Reverse factoring programs, which are also accurately described as supply chain finance (although many people mistakenly reference SCF to refer to the broader trade financing or fintech arenas), require a careful internal process orchestration that must include procurement, accounts payable, treasury and executive leadership to be successful. During an outstanding panel discussion led by The Trade Advisory’s Tony Brown at the CFA’s Supply Chain Finance/Factoring World event in Miami last week, two panelists, Kyriba’s Eric Riddle and Wells Fargo’s Stephen Elson, provided contrasting examples of what successful and poorly performing reverse factoring programs look like.
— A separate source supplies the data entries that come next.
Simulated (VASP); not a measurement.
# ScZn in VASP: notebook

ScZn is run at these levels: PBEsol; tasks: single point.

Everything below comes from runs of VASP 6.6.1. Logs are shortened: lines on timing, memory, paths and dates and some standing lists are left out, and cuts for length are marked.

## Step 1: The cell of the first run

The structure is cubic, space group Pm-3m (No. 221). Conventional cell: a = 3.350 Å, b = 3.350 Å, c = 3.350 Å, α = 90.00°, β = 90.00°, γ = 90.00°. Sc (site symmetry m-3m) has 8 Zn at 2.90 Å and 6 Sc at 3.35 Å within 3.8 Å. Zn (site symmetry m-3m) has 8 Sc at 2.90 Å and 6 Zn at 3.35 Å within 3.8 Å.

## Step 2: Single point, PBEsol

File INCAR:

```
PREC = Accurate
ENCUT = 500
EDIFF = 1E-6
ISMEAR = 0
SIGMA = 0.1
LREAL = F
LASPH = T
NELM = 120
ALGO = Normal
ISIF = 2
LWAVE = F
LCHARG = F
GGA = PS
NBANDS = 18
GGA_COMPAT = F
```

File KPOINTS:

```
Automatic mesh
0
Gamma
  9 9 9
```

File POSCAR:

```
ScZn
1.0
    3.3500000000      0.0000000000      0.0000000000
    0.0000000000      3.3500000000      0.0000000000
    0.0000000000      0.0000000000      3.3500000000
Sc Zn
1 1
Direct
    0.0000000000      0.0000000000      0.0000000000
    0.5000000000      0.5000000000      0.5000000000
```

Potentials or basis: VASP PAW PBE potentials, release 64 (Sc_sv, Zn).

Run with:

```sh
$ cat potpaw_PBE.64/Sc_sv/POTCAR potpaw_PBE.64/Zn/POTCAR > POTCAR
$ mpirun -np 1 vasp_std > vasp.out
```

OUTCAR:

On the “happy” side, a $10 billion firm in the consumer packaged goods space pursued a reverse factoring program to free up working capital because of an executive requirement. The program, which only involved 35 suppliers initially, still ended up freeing up $75 million in working capital in the first year, in large part because of executive alignment between the CFO and CPO and sponsorship and involvement by the CEO, as well as in-the-trenches support from the procurement and accounts payable team members who were actively involved in the program design.
The “horror” example came from a retailer that did not have the same level of internal alignment. Only treasury and A/P were involved in program design and the organization was not successful in communicating the term extension to suppliers, as procurement was not fully onboard with the initiative and suppliers were given a choice on whether they opted in our not. The implementation of the program also happened to coincide with an ERP system conversion, which complicated on-boarding and data requirements.
As a result, uptake was, not surprisingly, low and DPO extension was minimal. The program, which involved 72 suppliers (from only categories that procurement blessed in the end) resulted in only a $5 million working capital improvement, a trivial amount compared with what could have been an immediate nine figure improvement based on the spend/suppliers that could have been involved if procurement had a seat at the early table. For this organization it’s likely a simple inventory optimization or S&OP process could have been far more effective.
If you want to avoid a reverse factoring horror story, do yourself a favor. Make sure that the program as CEO- or board-level sponsorship and initial alignment and involvement of procurement, accounts payable and treasury — ideally with a CFO steering the ship. And make sure procurement not only has a seat at the reverse factoring table but is fully supportive of the initiative, including defining in-scope suppliers and categories from the start.